At this moment in time I would not have intransitive verbs or transitive verbs at all. To me they are verbs. When they are transitive, they have a different meaning from when they are intransitive so to me the destinction is in the meaning.
I'd strongly suggest to add a column "inflection", to either "wordtype" or "word" table; this would specify which inflection does a word use, and whether it is regular or irregular. If it is known which inflexion a word uses and if it is regular, then all its inflected forms could be generated automatically.
I see that there is column "languageid" in "meaningtext" table. If I understand this, it means that meaning of a word could be written down in various languages, and I second this. But I wonder how are you going to do the same for other data which might need to be translated (for example, column "characterset" of of "characterset" table - I understand that this is pure text? Were you thinking about this?
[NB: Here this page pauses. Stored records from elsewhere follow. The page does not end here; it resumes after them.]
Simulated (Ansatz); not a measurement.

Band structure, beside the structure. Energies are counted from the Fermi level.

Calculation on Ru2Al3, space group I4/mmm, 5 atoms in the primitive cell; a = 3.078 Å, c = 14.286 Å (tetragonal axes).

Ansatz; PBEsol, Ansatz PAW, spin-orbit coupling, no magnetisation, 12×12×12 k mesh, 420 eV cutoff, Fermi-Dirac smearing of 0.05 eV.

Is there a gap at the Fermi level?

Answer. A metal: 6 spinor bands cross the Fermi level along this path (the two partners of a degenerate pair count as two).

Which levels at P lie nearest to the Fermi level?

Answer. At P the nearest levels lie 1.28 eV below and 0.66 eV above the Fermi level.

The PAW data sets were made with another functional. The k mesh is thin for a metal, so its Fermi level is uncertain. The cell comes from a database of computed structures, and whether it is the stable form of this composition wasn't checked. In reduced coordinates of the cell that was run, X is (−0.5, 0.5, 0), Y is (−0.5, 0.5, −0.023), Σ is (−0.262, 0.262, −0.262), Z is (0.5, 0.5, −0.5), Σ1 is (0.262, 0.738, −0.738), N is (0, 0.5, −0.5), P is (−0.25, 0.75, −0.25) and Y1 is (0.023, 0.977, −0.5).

The fields "Sign" :) "Gender" "WordType" all relate to meaning; Ultimate Wiktionary will eat its own dogfood or when a translation to a word like noun is added like I did for Afrikaans recently, this translation is the one that will be used in the User Interface
OK, but what if you have a longer phrase as a table field? For example, an "inflection" in table "inflection" might be "male genitive superlative" or "3rd person plural female past". I don't think it makes sense to add such phrases to the dictionary as proper entries, only so that the dictionary would have translations of them.
Are some table fields inherently translatable? Is this what you had in mind above?
Most if not all text fields will be inherently translatable, this is what I have very much in mind. The name of a font will not be translated but that is the only one at this point in time. It makes perfect sense to have this in the UW as it allows us to have a self learning User Interface. The thing is; it has function.
Were you thinking about a way to register examples of use, similar to meaning? Or would examples of use be simply a raw text in "meaningtext" table?
Idiom, proverbs will be a "wordtype" as much as noun is. Therefore a proverb will relate to a keyword through WordRelation. I have updated the table Relation with a newfield "SameLanguageOnly" this ensures that the relation is applicable within the same language so the relation would be "proverb" and it would combine "apple" with "an apple a day keeps the doctor away".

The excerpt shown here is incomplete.